In the year ahead, Oliver said program administrators' chief concerns probably will center on softening rates. “Our transportation business is fairly stable, but there still is a little pressure on rates there,” he said. “You get into some of the more Main Street things, it's tough.”
Rob Roberts
Casualty & Surety Inc. (CSI)
For CSI, a program administrator that specializes in mining, transportation and assisted living, the softer market means an opportunity to revive a previously shut-down program.
Rob Roberts, executive vice president, said CSI lost a carrier for one of its programs in 2003 and was unable to find a replacement, which was not such an unusual occurrence back then–even for profitable programs. To keep its business, CSI switched gears and placed the accounts as a surplus-lines broker. Now, as insurers show renewed interest in program business, CSI is in negotiations with a carrier to restart its program, Roberts said.

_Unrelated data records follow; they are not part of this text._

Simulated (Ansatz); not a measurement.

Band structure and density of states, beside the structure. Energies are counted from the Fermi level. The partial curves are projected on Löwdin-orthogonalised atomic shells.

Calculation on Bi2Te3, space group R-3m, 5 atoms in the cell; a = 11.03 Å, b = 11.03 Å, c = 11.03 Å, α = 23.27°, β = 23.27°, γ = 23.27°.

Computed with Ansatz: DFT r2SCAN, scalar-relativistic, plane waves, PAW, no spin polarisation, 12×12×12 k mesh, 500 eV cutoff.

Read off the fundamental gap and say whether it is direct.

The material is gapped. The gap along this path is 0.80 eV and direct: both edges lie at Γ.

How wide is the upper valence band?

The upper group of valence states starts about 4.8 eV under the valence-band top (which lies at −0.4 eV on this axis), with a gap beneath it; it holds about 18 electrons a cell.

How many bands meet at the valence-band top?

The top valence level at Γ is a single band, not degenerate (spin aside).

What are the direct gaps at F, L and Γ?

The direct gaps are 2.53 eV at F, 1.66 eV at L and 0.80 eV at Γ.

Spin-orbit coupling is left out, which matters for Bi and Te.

CSI's situation appears to be a variation on a theme sounded by other program administrators contacted for this special report. Few programs seem to be formed from scratch these days. Rather, the new programs are aggregations of business for which the program administrator has a track record.
“It's not like it was back in the late '90s, where if you had an idea, all of a sudden you had a program,” Roberts said. “They (insurers) still want to see the data. Even if it's older data”–like for CSI's suspended program.
“We had to update the proposal,” Roberts said, “and pull data from a couple years to make current-year loss runs available.”
If CSI succeeds in reviving its program, it expects to write about $10 million for it by the end of its first year, Roberts said. He added, however, that carriers seem willing to entertain programs as small as $3 million to $5 million, “as long as it's true niche business.”
Roberts said insurers also are more open to coverage enhancements these days. “All four of our carrier partners are willing to listen to our suggestions,” he said. “We talk to them at least monthly.” A few years ago, a carrier added flood and earthquake exclusions to the contractors equipment coverage of one of CSI's mining programs. Now, Roberts said, they can again offer flood and earthquake coverage. “Not on every account, but on more and more,” he said, “especially on large-account renewals.”
Like many program administrators, Roberts said it has been difficult to maintain rates in the softening market, although the mining programs have been fairly stable. “It's hard to get an increase, but we certainly aren't offering many decreases,” he said. “In the transportation sector, though, we are seeing anywhere from 10% to 15% rate decreases on profitable accounts.”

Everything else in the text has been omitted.